Without dev containers, the typical workflow involves:

  1. Opening a cloud instance (e.g., an EC2 instance).
  2. Copying your code to the instance.
  3. Installing dependencies, Docker, and the nvidia container runtime.
  4. Starting the container manually.
  5. Repeating these steps whenever you make changes to your code.

This process is not only time-consuming but also inefficient because changes to the code are not reflected in real-time. Developers must restart containers to see their updates, which slows down iteration.

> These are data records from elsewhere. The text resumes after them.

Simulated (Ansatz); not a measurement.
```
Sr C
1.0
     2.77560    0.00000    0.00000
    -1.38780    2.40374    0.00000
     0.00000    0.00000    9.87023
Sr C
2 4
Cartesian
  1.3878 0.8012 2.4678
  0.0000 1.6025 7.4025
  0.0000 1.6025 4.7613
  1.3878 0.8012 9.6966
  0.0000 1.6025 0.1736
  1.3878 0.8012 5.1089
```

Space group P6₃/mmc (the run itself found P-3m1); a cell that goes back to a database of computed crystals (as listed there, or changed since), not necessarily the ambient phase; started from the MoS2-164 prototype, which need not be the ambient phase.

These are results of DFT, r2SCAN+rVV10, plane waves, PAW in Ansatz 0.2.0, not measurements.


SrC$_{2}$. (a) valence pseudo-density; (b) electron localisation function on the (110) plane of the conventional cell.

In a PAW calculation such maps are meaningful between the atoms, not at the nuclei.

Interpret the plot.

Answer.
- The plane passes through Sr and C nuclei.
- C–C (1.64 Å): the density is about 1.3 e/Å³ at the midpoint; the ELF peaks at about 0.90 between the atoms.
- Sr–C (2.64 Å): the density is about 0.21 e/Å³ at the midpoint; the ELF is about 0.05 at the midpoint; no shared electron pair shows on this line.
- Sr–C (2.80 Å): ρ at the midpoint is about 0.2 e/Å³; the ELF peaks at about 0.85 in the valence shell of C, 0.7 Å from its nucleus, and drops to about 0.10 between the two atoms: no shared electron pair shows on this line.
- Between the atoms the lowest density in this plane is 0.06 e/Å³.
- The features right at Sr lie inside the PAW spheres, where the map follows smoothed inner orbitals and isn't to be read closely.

Dev containers solve this problem by providing hot-reloading containers that start a GPU-enabled instance in the cloud and enable hot-reloading on your code. Any changes you make to your code are instantly reflected in the running container, making testing and development much faster and more efficient.

How dev containers work

Dev containers take as input the gpu type, your project files and a Dockerfile. They then start an instance with the specified gpu type and start a container. The container runs a hot-reloading server that watches for changes in your project files. When a change is detected, the server rebuilds the container and restarts it with the updated code.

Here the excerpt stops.